A legal story that broke last week in reference to a Twitter account and its ownership brings up some interesting questions about how brands and companies should consider or engage Twitter – or perhaps all of social media.  The specific lawsuit that was written about in outlets like the New York Times and BBC focuses on the legal challenge and its possible precedents in relation to a user’s 17,000+ followers that were initially generated while he was working for a company.  Upon leaving the company (phonedog.com) eight months ago, he was given permission to maintain the account and even changed the name to be completely his own.  The parameters of the suit are seemingly too convoluted to focus on whether the ruling will set any clear legal precedence, but those same questions provide a solid basis for ground rules on social branding.

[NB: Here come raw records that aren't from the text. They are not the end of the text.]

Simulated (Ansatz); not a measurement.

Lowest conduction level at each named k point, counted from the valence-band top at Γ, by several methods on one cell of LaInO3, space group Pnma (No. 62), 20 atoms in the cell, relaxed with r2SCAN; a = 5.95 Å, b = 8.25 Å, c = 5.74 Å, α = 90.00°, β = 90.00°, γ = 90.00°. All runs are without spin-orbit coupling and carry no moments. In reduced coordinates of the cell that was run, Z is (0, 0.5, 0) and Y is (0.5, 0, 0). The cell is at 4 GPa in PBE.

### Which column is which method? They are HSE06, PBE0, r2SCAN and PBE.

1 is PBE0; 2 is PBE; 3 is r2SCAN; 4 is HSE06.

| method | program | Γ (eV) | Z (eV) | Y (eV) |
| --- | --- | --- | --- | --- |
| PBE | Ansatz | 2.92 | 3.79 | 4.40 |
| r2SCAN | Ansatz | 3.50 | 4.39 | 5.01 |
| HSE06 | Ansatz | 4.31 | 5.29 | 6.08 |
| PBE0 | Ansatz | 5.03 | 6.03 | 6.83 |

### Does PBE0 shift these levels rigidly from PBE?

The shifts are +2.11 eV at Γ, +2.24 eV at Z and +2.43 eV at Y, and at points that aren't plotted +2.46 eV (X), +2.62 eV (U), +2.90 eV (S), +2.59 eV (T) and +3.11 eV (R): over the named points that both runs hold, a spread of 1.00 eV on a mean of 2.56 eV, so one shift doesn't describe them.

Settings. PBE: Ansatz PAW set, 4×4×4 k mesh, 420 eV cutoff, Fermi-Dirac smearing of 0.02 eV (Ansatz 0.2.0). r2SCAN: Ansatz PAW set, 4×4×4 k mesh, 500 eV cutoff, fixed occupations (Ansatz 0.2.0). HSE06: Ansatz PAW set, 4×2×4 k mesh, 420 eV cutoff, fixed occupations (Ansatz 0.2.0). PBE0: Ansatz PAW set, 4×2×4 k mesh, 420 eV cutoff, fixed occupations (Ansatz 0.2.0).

Before getting into assigning a worth to your tweets, let’s look at a couple of the main foundations for your social outreach. There are a number of routes you can take with the two most popular being an official voice of the company or the use of a personality – either within or outside of the company.  Both offer strong opportunities but both are also rife with challenges.

The official voice of the company works because it is always supposedly from you (the company).  Maybe one of its values is that it can never up and leave you – taking its followers along – but depending on the platform, the company voice might not be considered as authentic or it might be thought of as too dry and unimportant.  It takes more than just posting to engage a large base and only consistent communication complemented by other outreach can build a passionate following.  Knowing that, social outreach is not a medium to fly into without a strategy and discussion of tone, frequency and communication.  It also cannot be considered as something that you can constantly change.

The option of working through other entities might work for you if your goal is to reach a large group of people quickly – perhaps via someone they trust.  There is an element of control you will be lacking in this engagement, but with the proper partner, it can lead to quick engagement of larger groups if that is what you are looking for.  Of course, you are effectively leveraging an individual’s personae to communicate with readers or consumers who will relate positively with you company or product. It’s all great when the positives line up nicely with your product or releases, but you won’t have total control over it.

With either of these – and all other forms and formats – there is strong value that is completely dependent on what you are trying to convey and how you want to convey it.  Either way, strategy is the most important and shouldn’t rely on your hiring of someone to just write.  If you hire anyone, it should be a social strategist and they should formulate the strategy only have a bunch of meetings with the marketing, publicity groups or whatever combination makes sense for your organization.  Perhaps only after you’ve defined the strategy can you place a hard value on the elements of your social campaign.  Unfortunately, there is no one metric that correlates with everyone’s needs.

In the case of Noah Kravitz, there is no way his readers are worth $2.50 each – the amount Phonedog is seeking from Kravitz) and I personally don’t believe the company can lay claim to anything he has done with that list because it has always been just him – even with his old user name being both his name and the company’s name, the company was not represented without Noah’s name in there. As we don’t know the specifics, we can’t fully judge, but I don’t see grounds for the company to get any compensation.  They didn’t hire him specifically to start-up a Twitter feed for them and there didn’t seem to be any bespoke characteristics they might have developed for Kravitz to speak of when representing the business full and not himself.

While this legal wrangling will most likely not set any precedent, there are some things companies should do to protect themselves when it comes to social IP and the off-chance of it flying away if an employee (or more)  should leave:

  • Establish a clear social strategy for official communications and also for other employees who might invoke the company’s business when tweeting on their own behalf.  Besides mitigating PR issues, not setting clear parameters for employees discussing company issues (or not) there may be competitive or SEC issues that could arise if they share too much.  Make sure your internal and external strategies are clear and consistent.
  • If you start a social presence from scratch, make sure it has a specific POV or narrative that is consistent with your brand.  Whether in tone of voice, personality or whatever, that specific element effectively instills what could be considered social IP.  Even if you are engaging a person to create a following, establish it as a work-for-hire so that ownership is still in the control of the company if that person decides to bolt.
  • If going the route of bootstrapping on existing outlets, ensure that they work with your communication, but also make sure that there is no confusion who’s doing the communicating for who.  In this case, an outside source is communicating on the company’s behalf – so the company cannot expect to have ownership and control of the outside source.  Clear expectations are key – especially when determining if you want to transition this quick-reach solution to the long-term. As there are complexities related to the long-term when using outside sources, its one more reason to have a clear strategy prior to engaging social outreach.

Sadly, there are many more questions than answers when it comes to social and that’s why its imperative to lay a solid foundation or ground rules for your social branding. Whether it is corporate updates, product information, help or just the weather that you want to provide for your social minions, keep yourself out of a legal quandary by laying down strong ground rules for your business and employees.